Cultivating Democratic Leaders from Marginalized Groups in Thailand
The project was designed to engage young people from marginalized populations in four regions of Thailand, to empower them to voice their needs, access their rights, participate in political processes, and improve their lives and communities. The grantee set out to create new leaders among young people to lead actions in the disenfranchised communities. While the project supported the implementing partners financially and to a lesser extent with expertise, it did not demonstrate significant added-value in the area of democratic development. The trainees were by and large already engaged in development work in their communities and, once the project ended, the partners and the young people continued as before. The project designers would have been more aware of this, and potentially had a chance to rethink the relevance of the design, if they had reviewed existing and earlier practice in this area, and had considered in more depth the way NGOs in the regions work and from where they get their funding. The project fell into the trap of becoming, essentially, a short-term provider of funds.
Lessons from Project
After a project ends local partners should be able to continue the work begun. Specifically, mobilized young people should have follow-up, guidance and resources. Building fundraising techniques into the project design could address this issue. Such forward planning may include developing networks that can support young people including local authorities, media and potential donors (private and public sector).
One criterion for selection of youth was perceived leadership ability, not their potential influence in their community nor the likely longevity of their participation in community activities.
What will be the role and responsibilities of the implementing partners at each stage of the project (and after)? Do they have the capacity to achieve these? If necessary, include capacity building/training of partners into the preliminary stages of project activity. In this case, control remained in the grantee’s office in Bangkok and was not delegated to the regions. As a result, quality control could not be guaranteed without additional personnel being allocated to the project, with resulting additional costs. This structural weakness created a corresponding imbalance between money spent at central level versus the grassroots level.

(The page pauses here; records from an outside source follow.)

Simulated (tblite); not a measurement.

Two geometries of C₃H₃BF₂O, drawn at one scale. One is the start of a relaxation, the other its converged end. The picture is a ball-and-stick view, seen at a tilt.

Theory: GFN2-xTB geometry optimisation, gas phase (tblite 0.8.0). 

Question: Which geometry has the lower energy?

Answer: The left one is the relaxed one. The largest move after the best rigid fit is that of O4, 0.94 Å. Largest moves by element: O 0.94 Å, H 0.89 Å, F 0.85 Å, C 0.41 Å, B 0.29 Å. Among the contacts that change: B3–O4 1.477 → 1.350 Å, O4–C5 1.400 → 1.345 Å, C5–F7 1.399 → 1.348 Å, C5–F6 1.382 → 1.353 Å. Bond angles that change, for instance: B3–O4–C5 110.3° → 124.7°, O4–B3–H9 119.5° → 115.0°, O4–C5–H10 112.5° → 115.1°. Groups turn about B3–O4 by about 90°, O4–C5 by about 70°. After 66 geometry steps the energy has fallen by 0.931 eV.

The one potentially new element of the project – the participant survey – did not underpin the activities of the project participants; the issues actually addressed were those that have been the focus of actions in this region for some time and which are the focus of other local projects. Trainees were already engaged in development work in their communities and, once the project ended, continued as before. The project designers would have been more aware of this if they had reviewed existing and earlier practice in this area, and had considered in more depth the way NGOs in the regions work and their funding sources.
Raising expectations of young people and then leaving them unmet because there is no follow-up is bad practice. Building sustainability into actions that depend on a group that is by nature evolving and likely to move on is also difficult. Consulting young people and involving them in project design, monitoring and evaluation may help. Set up “buddy” systems where more senior/experienced/older youth agreed to mentor younger people not yet of an age to participate in the project formally.
When project beneficiaries are marginalized not only by geography and ethnic origin but by mainstream politics and public attitudes, advocacy opens up a political space in which the aspirations and expectations of young people and their communities are more likely to be met. Survey results might have been of interest to the media generally – including international media – and media coverage might have contributed to putting some serious social issues on the political agenda
Media as a component of project activity is not the same as involving media in order to publicize the project or organizations involved. Survey results might have been of interest to the media generally (including international media) and media coverage might have contributed to putting some serious social issues on the political agenda.
If local media – for political or other reasons – are reluctant to pick up on issues, consider contacting international correspondents based in the country. To do this effectively, and to ensure that local stakeholders are not put at risk of political or personal reprisals, take on an experience media liaison officer or commission the services of a media agency for advice.
Before beginning on project design, ensure that issues that need to be addressed have been mapped comprehensively and a stocktaking of previous and ongoing projects or programmes with the same or similar focus. Carry out a stakeholder analysis of potential partners’ capacity and financial viability. Does an organization have a secure funding base or does it stumble from project to project seeking funds to stay afloat? If there are resourcing problems in a given area, or any group of NGOs, do not add to these by bringing in short-term funds without addressing the longer-term problem.
An unanticipated outcome of the project was the impact on young people of being brought together from the four different regions. The opportunity to move outside their own area of concern and experience differences and similarities among other young people was mentioned by several participants as the most memorable aspect of the project.